Hi!

I have updated the branch benchmarks in the pyperformance server and now
they include 3.9. There are
some benchmarks that are faster but on the other hand some benchmarks are
substantially slower, pointing
at a possible performance regression in 3.9 in some aspects. In particular
some tests like "unpack sequence" are
almost 20% slower. As there are some other tests were 3.9 is faster, is not
fair to conclude that 3.9 is slower, but
this is something we should look into in my opinion.

You can check these benchmarks I am talking about by:

* Go here: https://speed.python.org/comparison/
* In the left bar, select "lto-pgo latest in branch '3.9'" and "lto-pgo
latest in branch '3.8'"
* To better read the plot, I would recommend to select a "Normalization" to
the 3.8 branch (this is in the top part of the page)
   and to check the "horizontal" checkbox.

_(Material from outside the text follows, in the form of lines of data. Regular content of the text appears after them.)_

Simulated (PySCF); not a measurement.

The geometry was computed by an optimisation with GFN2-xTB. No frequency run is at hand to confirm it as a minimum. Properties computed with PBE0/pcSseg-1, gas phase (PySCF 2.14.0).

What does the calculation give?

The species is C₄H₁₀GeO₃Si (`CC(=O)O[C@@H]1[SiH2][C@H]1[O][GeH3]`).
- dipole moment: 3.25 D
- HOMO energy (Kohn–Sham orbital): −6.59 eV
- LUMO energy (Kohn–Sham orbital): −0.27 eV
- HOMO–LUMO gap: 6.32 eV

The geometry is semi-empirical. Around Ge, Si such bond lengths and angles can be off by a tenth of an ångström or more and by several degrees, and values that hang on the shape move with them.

These benchmarks are very stable: I have executed them several times over
the weekend yielding the same results and,
more importantly, they are being executed on a server specially prepared to
running reproducible benchmarks: CPU affinity,
CPU isolation, CPU pinning for NUMA nodes, CPU frequency is fixed, CPU
governor set to performance mode, IRQ affinity is
disabled for the benchmarking CPU nodes...etc so you can trust these
numbers.

I kindly suggest for everyone interested in trying to improve the 3.9 (and
master) performance, to review these benchmarks
and try to identify the problems and fix them or to find what changes
introduced the regressions in the first place. All benchmarks
are the ones being executed by the pyperformance suite (
https://github.com/python/pyperformance) so you can execute them
locally if you need to.

---

On a related note, I am also working on the speed.python.org server to
provide more automation and
ideally some integrations with GitHub to detect performance regressions.
For now, I have done the following:

* Recompute benchmarks for all branches using the same version of
pyperformance (except master) so they can
   be compared with each other. This can only be seen in the "Comparison"
tab: https://speed.python.org/comparison/
* I am setting daily builds of the master branch so we can detect
performance regressions with daily granularity. These
   daily builds will be located in the "Changes" and "Timeline" tabs (
https://speed.python.org/timeline/).
* Once the daily builds are working as expected, I plan to work on trying
to automatically comment or PRs or on bpo if
we detect that a commit has introduced some notable performance regression.

Regards from sunny London,
Pablo Galindo Salgado.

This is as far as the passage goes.